The next bewilderment of the OT comes from what I will just label as the Levitical Laws.  In here, there are laws that seem to be strange, obscure, cruel, outdated, and culturally defined.  Many people wonder why Christians don’t follow these laws anymore.  Without too much detail I just want to introduce the concept of the three separate types of laws.  There are civil laws, laws that were primarily directed toward how the Jewish people would conduct their lives in a way that would separate themselves from the people around them.  Next there are ceremonial laws, laws that governed how they would conduct themselves with issues regarding the temple and people’s interaction with it.  Lastly, there are moral laws, these are the laws that are meant to give direction on what things are morally prohibited, permissible, and obligatory.  Understanding this structure of different types of laws, it gives more credibility to the justification for not following all the Levitical laws, and how we can say somethings were cultural and other things were meant to be eternal.  The ceremonial and civil laws are more generally thought to be cultural in some way, while moral laws are thought to transcend time and culture.

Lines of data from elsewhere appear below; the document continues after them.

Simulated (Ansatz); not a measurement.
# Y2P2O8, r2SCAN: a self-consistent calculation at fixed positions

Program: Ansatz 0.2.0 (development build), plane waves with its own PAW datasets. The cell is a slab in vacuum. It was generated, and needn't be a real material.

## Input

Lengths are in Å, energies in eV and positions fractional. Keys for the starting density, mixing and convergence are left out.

Next, I want to address the attacks that are mounted at the patriarchs and the array of sinful behavior.  The objection essentially goes by showing all the sinful things the patriarchs did, whether it was polygamy or lying or betrayal or any other sin, and question the integrity of a god who would allow His fathers of a faith to act in such a way.  I think this, like all the others is a legitimate concern, and needs to be deeply responded to, but here I will only offer one sort of way to look at.  I think it’s important to first note that the patriarchs didn’t have the Holy Spirit living inside them like we do now.  So, the standard for how a leader should conduct themselves wasn’t as stringent since they didn’t have God living inside them at all times convicting them of sin.  Next, it’s extremely important to take a look at the stories recorded around their lives and see how things turn out for them when they sin and when they obey God.  These narratives can be used as examples to show that when you live a life not in accordance with God’s design, you will suffer the consequences of living in sin.  Also, when you live an obedient life, you will reap the rewards of putting God first.  It is also a beautiful example of how God is able to use broken and sinful people, to bring about His will and display His glory.  It is a reminder to all of us that we are never too far gone for God to use us, or that we don’t need to be perfect for God to use us as His examples to the world.

Lastly, I want to address a less known observation, but a curious one.  If you were to read the OT without any prejudices, it’s very possible you would come to think that the afterlife or resurrection was an invention, a myth, or at most a highly speculative idea that has slim backing to it.  How can this be?  The Christian faith seems to be constantly talking about a future life in Heaven.  If Christianity came out of Judaism and is meant to just be a fuller revelation and continuance of Judaism as I believe, how could they have such a deep sense of an afterlife and resurrection that seems to be scarcely mentioned in the OT?  I have a few different thoughts on this.  They aren’t very well supported and may not even work, but they are just ideas that bring me some solace.  One reason is that maybe the resurrection is one of those things that just didn’t get revealed until later in the history of Israel and so that’s why it’s not frequently talked about.  Maybe it isn’t mentioned much because maybe there wasn’t a hope of a resurrection and afterlife until Christ came.  Maybe when people died, they went to some holding place or something, and that there was literally no afterlife for them to inhabit until after Christ came and conquered death.  So, before Christ, there was no need to talk about a resurrection because it wasn’t relevant yet.  I’m not sure either of these are good thoughts, but are interesting ideas I think and may at least spur on better thoughts.

I now just want to give suggestions for dealing with generic confusion or disagreement with the OT text.  It is important to be honest whenever reading the bible, so if something offends you or you disagree with it, it’s fine to bring that forward and be honest that you have an issue.  But what needs to happen next is maybe even more so important.  We must be always trying to find the truth a passage is trying to convey.  It would be a shame for you to disagree with a verse and discard it as bunk, only to find out that you totally misunderstood the verse and condemned a verse for saying something it was never really saying.  Now, if after honest searching and studying you come to a clear conclusion about what this offensive verse is truly saying, then you are really left with one decision.  Are you going to be the one who tells God He is wrong and that He should yield to your wisdom?  Or will you be the one to admit you must be in error somewhere and work to yield to His wisdom?  This is possibly one of the most difficult things for us to do, especially if we have a clear and honest interpretation of a verse but fervently disagree with the teaching.  This gets to a deeper issue of how you view the bible, but that’s a topic for a different post.  I want to now turn my attention to the rest of ways we need to be aware of in order to clearly and effectively interpret and understand the OT.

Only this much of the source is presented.